Judge: Teresa A. Beaudet, Case: 20STCV19290, Date: 2023-11-16 Tentative Ruling



Case Number: 20STCV19290    Hearing Date: February 5, 2024    Dept: 50

 

 

Superior Court of California

County of Los Angeles

Department 50

 

JASON DIZON,

                        Plaintiff,

            vs.

WESTERN ASSET MANAGEMENT COMPANY, LLC, et al.,

                        Defendants.

Case No.:

20STCV19290

Hearing Date:

February 5, 2024

Hearing Time:    10:00 a.m.

 

[TENTATIVE] ORDER RE: 

 

DEFENDANT WESTERN ASSET MANAGEMENT COMPANY, LLC’S MOTION TO SEAL EXHIBITS TO DECLARATION OF TAMARA FREEZE ATTACHED TO PLAINTIFF’S MOTION IN LIMINE NO. 3

 

 

Background

Plaintiff Jason Dizon (“Plaintiff”) filed this action against Defendant Western Asset Management Company, LLC (“WAM”) on May 20, 2020. In the Complaint, Plaintiff alleges causes of action for (1) retaliation in violation of Equal Pay Act, (2) whistleblower retaliation, (3) retaliation in violation of FEHA, (4) retaliation in violation of Labor Code section 98.6, (5) discrimination on the basis of association with protected group in violation of FEHA, (6) failure to prevent discrimination and/or retaliation in violation of FEHA, (7) wrongful termination in violation of public policy, and (8) unlawful prohibition on discussing wages and working conditions.[1]

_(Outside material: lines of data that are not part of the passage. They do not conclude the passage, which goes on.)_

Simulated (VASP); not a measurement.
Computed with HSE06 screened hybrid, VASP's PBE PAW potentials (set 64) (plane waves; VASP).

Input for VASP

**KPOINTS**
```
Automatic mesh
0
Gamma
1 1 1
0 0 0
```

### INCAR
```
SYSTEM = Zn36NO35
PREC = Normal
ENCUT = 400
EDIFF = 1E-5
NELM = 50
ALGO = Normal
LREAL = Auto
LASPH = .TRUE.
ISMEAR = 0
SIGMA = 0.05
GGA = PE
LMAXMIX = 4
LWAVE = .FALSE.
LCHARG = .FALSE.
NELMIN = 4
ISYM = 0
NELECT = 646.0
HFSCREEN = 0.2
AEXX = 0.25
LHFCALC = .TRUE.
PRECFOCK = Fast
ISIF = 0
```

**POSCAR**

            On December 8, 2023, Plaintiff filed a Motion in Limine No. 3 to Exclude Evidence of Emails that Plaintiff Forwarded to Himself (herein, “Motion in Limine No. 3”). Plaintiff’s counsel, Tamara Freeze, filed a declaration in support of Plaintiff’s Motion in Limine No. 3, which attaches Exhibits A-E. 

WAM now moves “for an order sealing documents publicly filed by Plaintiff in his Motion in Limine No. 3 To Exclude Evidence of Emails That Plaintiff Forwarded Himself.” Plaintiff opposes.

Discussion

¿¿ Generally, court records are presumed to be open unless confidentiality is required by law. (Cal. Rules of Court, rule 2.550, subd. (c).) If the presumption of access applies, the court may order that a record be filed under seal “if it expressly finds facts that establish: (1) There exists an overriding interest that overcomes the right of public access to the record; (2) The overriding interest supports sealing the record; (3) A substantial probability exists that the overriding interest will be prejudiced if the record is not sealed; (4) The proposed sealing is narrowly tailored; and (5) No less restrictive means exist to achieve the overriding interest.” (Cal. Rules of Court, rule 2.550, subd. (d).)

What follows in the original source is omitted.